Japan Enters 2023 World Baseball Classic With Team USA In Its Sights
Since the inception of the World Baseball Classic in 2006, Japan has been a dominant power.
Japan won the first two WBC championships in 2006 and in 2009 and reached the semifinals in 2013 and 2017. Beyond the results, Japan’s rosters have often served as a preview of the next great Japanese players to come to MLB.
Daisuke Matsuzaka, Yu Darvish, Masahiro Tanaka, Kenta Maeda, Kosuke Fukudome and Hisashi Iwakuma all starred for Japan in the WBC before making the jump to MLB. Japan’s 2017 WBC team featured righthander Kodai Senga and outfielder Seiya Suzuki, both of whom received five-year contracts to come to MLB.
Yet, for all that previous talent and success, Japan’s 2023 WBC roster might be its best ever.
Japan enters this year’s WBC with a World Series-caliber rotation and a dangerous, power-packed lineup from top to bottom. After losing to Team USA in the semifinals in 2017, Japan added five major leaguers to this year’s team with an eye on taking down the defending champions.
“The ultimate goal is to beat Team USA,” Team Japan manager Hideki Kuriyama said at the Winter Meetings. “We take into consideration every possible player who can play for Team Japan, obviously in the major leagues as well. We’re going to include those guys as much as possible.”
Japan assembled a rotation that features two current MLB aces and two potential future ones. Angels two-way star Shohei Ohtani fronts the rotation and will participate without restrictions. Darvish, the 36-year-old Padres ace, makes his return to the WBC after starring as a 22-year-old in 2009.
But all eyes will be on young righthanders Roki Sasaki, 21, and Yoshinobu Yamamoto, 24.
Sasaki is the latest Japanese pitching phenom after he pitched a perfect game with 19 strikeouts last season and followed with eight perfect innings in his next start. He features a 97-100 mph fastball, a devastating splitter and finished second in Nippon Professional Baseball in strikeouts last season. Evaluators around the game project him to be a future No. 1 starter in MLB whenever he comes over.
Yamamoto, meanwhile, has won the last two Sawamura Awards, the NPB equivalent of the Cy Young Award. He may be posted after the season and will command a nine-figure contract.
“I think the whole Japanese team is stacked,” Team USA captain Mike Trout said. “Talking to Shohei about that team, he tried to tell me he doesn’t think he’s the best player on that team. I said, ‘No way is there somebody better than Shohei.’ But he knows his baseball players.”

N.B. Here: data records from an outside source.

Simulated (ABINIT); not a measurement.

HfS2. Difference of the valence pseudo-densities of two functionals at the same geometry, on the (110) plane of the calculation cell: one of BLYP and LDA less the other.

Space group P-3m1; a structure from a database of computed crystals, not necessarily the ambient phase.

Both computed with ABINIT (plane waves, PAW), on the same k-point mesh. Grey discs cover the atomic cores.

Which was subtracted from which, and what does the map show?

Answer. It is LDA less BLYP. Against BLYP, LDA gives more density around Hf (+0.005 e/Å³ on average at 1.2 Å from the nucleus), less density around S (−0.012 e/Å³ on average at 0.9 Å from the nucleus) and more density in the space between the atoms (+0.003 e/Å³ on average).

Pitching is the heart of Team Japan, but its lineup is plenty dangerous, too.
Ohtani provides elite power and speed in the middle of the order. Suzuki, 28, hit .262 with 14 home runs as a rookie for the Cubs last season. Outfielder Masataka Yoshida, 29, led Japan’s Pacific League in OPS each of the last two seasons and received a five-year, $90 million contract from the Red Sox. Cardinals 25-year-old outfielder Lars Nootbaar, whose mother is Japanese, hit 14 home runs in 108 games last year and became the first non-Japanese native ever added to the team.
And that's to say nothing of the team's NPB stars. Third baseman Munetaka Murakami, 23, hit 56 home runs last season to break Sadaharu Oh’s record for the most homers in a season by a Japanese-born player. First baseman Hotaka Yamakawa, 31, is a three-time Pacific League home run champion and hit 41 homers last season. Third baseman Kazuma Okamoto, 26, has had five straight 30-home run seasons for the Yomiuri Giants. Outfielder Kensuke Kondo is a career .307 hitter over 11 seasons. Outfielder Ukyo Shuto and shortstop Takumu Nakano have each won stolen base crowns.
With power, contact, speed and an elite rotation, Japan is a well-rounded team with few weaknesses. If all goes according to plan, it will get its rematch with Team USA with a medal on the line.
“Looking at the Team USA roster, that's really close to the best possible members you can get,” Kuriyama said. “Losing to them last time had us really strongly considering how we can win, how we can approach that game.
“It's really overall exciting to play with them, but at the end of the day, we really want to win that game against the U.S.”